As IRS post-filing compliance initiatives and notices continue to increase, improve service and efficiency in your tax practice with IRS Form 8821.

December 8, 2011
Sponsored by Beyond415
by Jim Buttonow, CPA.CITP

With tax season quickly approaching, most tax practitioners are focused on providing tax preparation services for their clients. Clients expect you to get their tax returns right each year, and they don’t expect to have problems after filing. But compared to 10 years ago, that picture is changing, as all major areas of Internal Revenue Service (IRS) post-filing compliance are up.

  • Mail audits are up 143 percent.
  • Office and field audits are up 65 percent.
  • Underreporter inquiries are up 290 percent.
  • New unpaid balance accounts are up 85 percent.
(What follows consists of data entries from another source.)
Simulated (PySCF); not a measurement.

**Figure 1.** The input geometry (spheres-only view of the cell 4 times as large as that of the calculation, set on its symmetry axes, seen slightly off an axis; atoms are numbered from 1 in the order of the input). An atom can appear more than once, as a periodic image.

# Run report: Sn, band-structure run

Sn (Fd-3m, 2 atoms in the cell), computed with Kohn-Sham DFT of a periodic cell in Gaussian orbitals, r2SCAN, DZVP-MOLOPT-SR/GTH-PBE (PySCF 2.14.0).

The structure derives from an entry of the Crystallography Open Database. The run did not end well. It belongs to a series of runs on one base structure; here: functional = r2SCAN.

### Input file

With the IRS sending more than 201 million notices a year to 156 million individual and business taxpayers, the likelihood of IRS interaction after you file your client’s return is high. In fact, compared to 2001, it is up more than 570 percent.

The IRS notice represents a potentially tenuous practitioner-client interaction, and tax professionals face a complex problem:

  • Notices come all year long, not just during tax season.
  • Often, clients receive a notice but don’t tell you about it.
  • There are more than a thousand IRS notices, and your firm may not regularly address many of them.
  • No one wants to lose a good client, and now it is more likely that your good clients are getting notices.

Given the increase of compliance by notice, it’s time for practitioners to change the way they serve their clients. This represents an opportunity to strengthen client relationships and solidify yourself as your clients’ year-round trusted tax advisor.

Here’s how:

  • Educate your clients on current and future IRS compliance trends: more notices.
  • Remind your clients that there is a large budget deficit — and the IRS can only get 84 percent of what it is due — amounting to at least $345 billion a year.
  • Inform your clients that notices are the most likely way the IRS will interact with them.
  • Be prepared. Receive a copy of the notice and have the authority to call the IRS on your client’s behalf with IRS Form 8821.

IRS Form 8821, Tax Information Authorization, allows you to receive copies of your client’s IRS correspondence, including all IRS notices and letters, at the same time your client receives them.

With Form 8821:

  • Check box 5a for you or your firm to get copied on client notices.
  • All you need is a signature from your client, and it’s a free service from the IRS.
  • You can get authorization for any prior year or form, and for three future years.
  • You can reassure your clients that you have them covered all year long.

When you receive the notice at the same time your client does, you’ll have more time to resolve the issue and avoid premature assessments, erroneous IRS actions and the resulting second and third notices.

Avoiding the second and third notice is key. Receiving subsequent notices is largely due to IRS processing delays. The IRS processes post-filing mail on time in only 19 percent of accounts management cases. Receiving the notice well before the deadline helps you complete all of the details necessary to resolve the issue on the first response. It also alleviates client concerns about how you’re working with the IRS.

Receiving client notices with Form 8821 also allows you more time to scope the engagement, including billing. A recent independent study of accounting firms found that firms spend, on average, 67 days a year on post-filing activity — but they can bill for only 28 percent of this time. Scoping the work involved is important. If notices are delayed, you’re more likely to be rushed and not formalize the engagement. This can lead to hours of unexpected, unbillable time.

Form 8821 also represents less risk than Form 2848, Power of Attorney. Form 8821 does not permit you to advocate your client’s position to the IRS. However, it allows you most of the options you need for your firm to provide year-round service:

  • You or someone in your firm can contact the IRS any time after filing Form 8821.
  • The IRS will fax account transcripts to you immediately upon request.
  • You can screen engagements. If you need to represent your client with a Form 2848, you can set a formal engagement, with an engagement letter and defined expectations. This leads to happier clients.

Here’s how to introduce Form 8821 to your clients:

  • Educate your client on the current state of IRS post-filing activity first, especially the proliferation of IRS notices;
  • Get a signed Form 8821 from your client during the next tax season. Add it as an addendum to the engagement letter for tax preparation; or
  • Get a Form 8821 now. Draft a short engagement letter to your client explaining the scope of what you are doing: getting copied on his or her IRS notices so that you can be proactive about any IRS post-filing activity.

All major areas of IRS post-filing compliance activity are up and will continue to increase. Form 8821 is a client service opportunity for practitioners to be proactive when their clients receive a notice, leading to better client retention and efficiency when working with the IRS.